A study conducted by the Asian Development Bank (ADB) recommended that Cambodia develop industry transformation maps in key sectors to enable transitions under the fourth industrial revolution (4IR). This should be accompanied by adequate investment in skills development for new and repositioned jobs.
A report titled Reaping the Benefits of Industry 4.0 through Skills Development in Cambodia was released on January 20 and examined the local garment and tourism industries – as the top two industries in terms of national employment, they are important drivers for growth and international competitiveness.
New technologies associated with the 4IR will eliminate some jobs in these industries, but the losses could be offset by higher demand created by rising productivity, potentially generating net gains of jobs amounting to 39 per cent in the garment industry and two per cent in tourism, the report claimed.
The study warns that there is no guarantee that displaced workers will necessarily move into newly created jobs without adequate and timely investments in skills development, despite overall positive expectations for net employment.
Job displacement is also more likely to impact women, who make up nearly 81 per cent of Cambodia’s garment manufacturing workers, it said.

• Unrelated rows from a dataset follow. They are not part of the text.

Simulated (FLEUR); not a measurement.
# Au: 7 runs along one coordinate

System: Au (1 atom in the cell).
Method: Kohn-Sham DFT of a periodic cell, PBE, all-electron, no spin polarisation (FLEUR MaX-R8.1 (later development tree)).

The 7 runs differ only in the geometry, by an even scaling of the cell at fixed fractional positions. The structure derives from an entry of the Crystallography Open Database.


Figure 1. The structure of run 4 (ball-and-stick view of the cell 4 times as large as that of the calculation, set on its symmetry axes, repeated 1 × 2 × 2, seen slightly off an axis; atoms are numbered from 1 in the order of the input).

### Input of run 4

“While 4IR could be transformative for jobs and skills in Cambodia, we must address the potentially disproportionate impact on women,” said ADB Country Director for Cambodia Sunniya Durrani-Jamal.
“We must improve knowledge of 4IR technologies and their benefits, support businesses including small and medium enterprises to adopt advanced technologies and offer support for retraining and re-skilling programmes through means including tax incentives to ensure that no one is left behind,” she said.
Cambodia should introduce new approaches to strengthen inclusion and social protection for entry-level workers, those at risk of job displacement and those who need advanced skills training. There is a need to develop technical and vocational education and training programs with dedicated 4IR credentials in key industries, the report said.
The study also found that employers surveyed in the two industries had limited understandings of 4IR technologies. When asked whether they had a good understanding of 4IR technologies and the relevance to their companies, only 28 and 35 per cent of garment manufacturing and tourism employers, respectively, agreed or strongly agreed.
ADB Principal Education Specialist Shanti Jagannathan said: “As 4IR technologies spread rapidly, extensive investments in digital skills will improve the chances of the young and old to access higher-quality jobs and lower the risk of job losses.
“Now is the time to rethink delivery of skills using virtual platforms and mobile technologies – and develop agile training institutions with courses and credentials that match market needs.”
Um Sotha, spokesman at the Ministry of Industry, Science, Technology and Innovation said on January 20 that Cambodia is implementing its Industrial Development Policy for 2015-2025 in conjunction with additional supporting mechanisms to adapt to the 4IR. But the country faces challenges due to having limited human resources in STEM fields.
“Addressing this problem, the ministry is mobilising experts in science, technology and innovation and compiling a roster,” he said.
He added that although his ministry has been tasked with facilitating 4IR transitions, it will be a joint effort because the changes will affect all sectors of the economy.